China: Pompeo misrepresented facts about Arctic affairs
Iran Press TV
Tue May 7, 2019 02:04PM
China says what US Secretary of State Mike Pompeo claims about its role in the Arctic rests on "ulterior motives" that lead Washington to contradict the facts.
Speaking on the eve of a meeting of the eight members of the Arctic Council, Pompeo said in northern Finland on Monday that the US plans to beef up its Arctic presence to keep Russia's and China's "aggressive behavior" in check in the region.
On Tuesday, Chinese Foreign Ministry spokesman Geng Shuang said at a regular press briefing in Beijing that the remarks were "a misrepresentation of the facts that has ulterior motives."
China will "not intervene" in matters between Arctic countries, but it will also "not be absent" from global issues on the Arctic, he added.
Geng said China has participated in Arctic affairs with "an open, cooperative and win-win attitude."
"We have no geopolitical calculations, and seek no exclusionary blocs."
"The Arctic issue is not only related to Arctic countries, but is also of global significance and international influence."
The Chinese official said Beijing was willing to cooperate with others to protect, exploit and govern the Arctic.
The US and Russia are members of the Arctic Council, but China only holds an observer status.
According to Pompeo, Beijing has invested massively in the region, almost $90 billion between 2012 and 2017, and intends to fully benefit from the advantages of the Northern Sea Route.
The shipping channel, which significantly cuts sailing times between the Pacific and Atlantic by passing north of Russia, is increasingly usable as the ice melts.
Elsewhere in the briefing, Geng said the administration of US President Donald Trump could not resolve any problem by adding tariffs on nearly all of the Chinese products headed to the United States.
The Chinese official welcomed negotiations on the issue of tariffs.
"Talks are by their nature a process of discussion. It's normal for both sides to have differences. China won't shun problems and is sincere about continuing talks."
"We hope the US side can work hard with China, to meet each other halfway, and on the basis of mutual respect and equality, resolve each other's reasonable concerns, and strive for a mutually beneficial, win-win agreement."

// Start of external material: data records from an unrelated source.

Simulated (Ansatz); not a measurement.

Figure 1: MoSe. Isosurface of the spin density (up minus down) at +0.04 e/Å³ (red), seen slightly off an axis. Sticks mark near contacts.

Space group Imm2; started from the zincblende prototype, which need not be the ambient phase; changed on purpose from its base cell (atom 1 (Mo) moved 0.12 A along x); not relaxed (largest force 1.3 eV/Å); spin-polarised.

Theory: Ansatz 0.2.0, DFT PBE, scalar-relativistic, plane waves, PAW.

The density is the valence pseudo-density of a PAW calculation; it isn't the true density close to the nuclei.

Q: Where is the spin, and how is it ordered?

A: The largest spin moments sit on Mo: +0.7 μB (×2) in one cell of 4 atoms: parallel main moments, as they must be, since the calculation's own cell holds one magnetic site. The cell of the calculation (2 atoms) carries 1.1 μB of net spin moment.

The widely-read state-run Global Times tabloid said in an editorial that Beijing's willingness to continue with the talks in the face of Trump's tweets shows it would remain calm and "focus on the talks rather than engage in public opinion warfare."
In a commentary, the paper's parent, the ruling Communist Party's official People's Daily, said China had weathered such threats from the United States before, and would keep calm.
On Sunday, Trump threatened to impose tariffs on US-bound Chinese products, while announcing a dramatic increase in the tariffs that are already in place.